Checking in on Dining Services

News

Three critical health violations and two renovation projects. Capital’s dining services have undergone a lot over these past few months. 

On Aug. 20, the Franklin County Health Department completed a report that found that the MDR had committed three critical health violations.

One of the violations stated that the handwashing sink was being used to store equipment. In the report, the health department stresses that a handwashing sink should only be used for the purpose of cleaning hands.

Another violation was that lettuce was found to be at a holding temperature of 70F. According to the health report, all cold holding foods should be held at 41F or below.

Daniel Parton, director of dining services, acknowledged that some of the equipment in the kitchen is old, so instead of using a standard temperature control measure, they use a measurement called “time in lieu of temp.”

Daniel Parton, director of dining services. Photo taken by Robert Cumberlander.

“We’ve converted to using time in lieu of temp,” Parton said. “So we document what time things went out and our process is that in two hours, if those items are still there, then we will replace them.”

The third and final violation was that apples in the self-service area were not properly protected from contamination by customers. For a while, the apples were in a bowl that sat on a counter by the salad station. The health department suggested wrapping each of the individual apples in plastic.

Dining services has rectified this by putting apples and other fruits behind a “sneeze guard,” which are the glass barriers above the food. Students can then use tongs to withdraw the fruit.

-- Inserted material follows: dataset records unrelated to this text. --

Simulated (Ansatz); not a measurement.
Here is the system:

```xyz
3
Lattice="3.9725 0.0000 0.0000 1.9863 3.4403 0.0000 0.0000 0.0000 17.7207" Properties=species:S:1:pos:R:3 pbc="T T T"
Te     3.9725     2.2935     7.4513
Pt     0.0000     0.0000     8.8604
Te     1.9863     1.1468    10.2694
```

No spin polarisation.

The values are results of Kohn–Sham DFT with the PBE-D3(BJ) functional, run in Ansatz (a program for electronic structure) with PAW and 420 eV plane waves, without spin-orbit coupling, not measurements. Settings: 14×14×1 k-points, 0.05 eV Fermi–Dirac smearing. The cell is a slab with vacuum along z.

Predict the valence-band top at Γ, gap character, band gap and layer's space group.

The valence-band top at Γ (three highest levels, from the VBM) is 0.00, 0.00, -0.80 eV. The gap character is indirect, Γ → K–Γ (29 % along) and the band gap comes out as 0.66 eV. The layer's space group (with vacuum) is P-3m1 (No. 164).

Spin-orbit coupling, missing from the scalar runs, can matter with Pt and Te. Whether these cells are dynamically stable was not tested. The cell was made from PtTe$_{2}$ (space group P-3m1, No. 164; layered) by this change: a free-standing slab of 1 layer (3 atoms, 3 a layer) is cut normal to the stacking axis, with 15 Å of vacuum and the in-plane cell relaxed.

This is located at the deli station.

To combat the third violation, a sneeze guard was added on the deli station.

More noticeable changes to dining services have been the renovations in the MDR, which took place earlier in the summer so that it would look presentable for summer camps.

After the MDR, the entire kitchen area in One Main was gutted so that it could be replaced with new equipment. They are also pushing for students to use the kiosks to order their food.

“Right now, there’s about 2,200 meals a week that come out of One Main,” said Parton, “and 95 percent of those happen between 6 and 10 p.m. at night.”

Parton also shed some light on the financing behind all of this.

“I would say about $1.2 million dollars for everything that has been done so far. And again, that’s money that Aladdin invested into the program. That wasn’t money that Capital spent,” Parton said.

There have also been changes to the meal plan system. These changes don’t apply to the ultimate meal plan, which still operates as is. 

Heather Barr, senior, wrote an article for The Chimes last year when changes to the meal plan system were first talked about. The article is called, “Meal plan changes, remodel in store for dining services,” and can be found on our website.

Originally, meal plans would reset every week and then from there you would be able to swipe a certain amount of times before you ran out again. 

With the new block plans, you pay a certain amount upfront and then you’re responsible for budgeting the swipes you have for the rest of the semester.

Parton also talked about future plans for dining services.

“The next thing for us would be to update and expand the menu in One Main,” Parton said.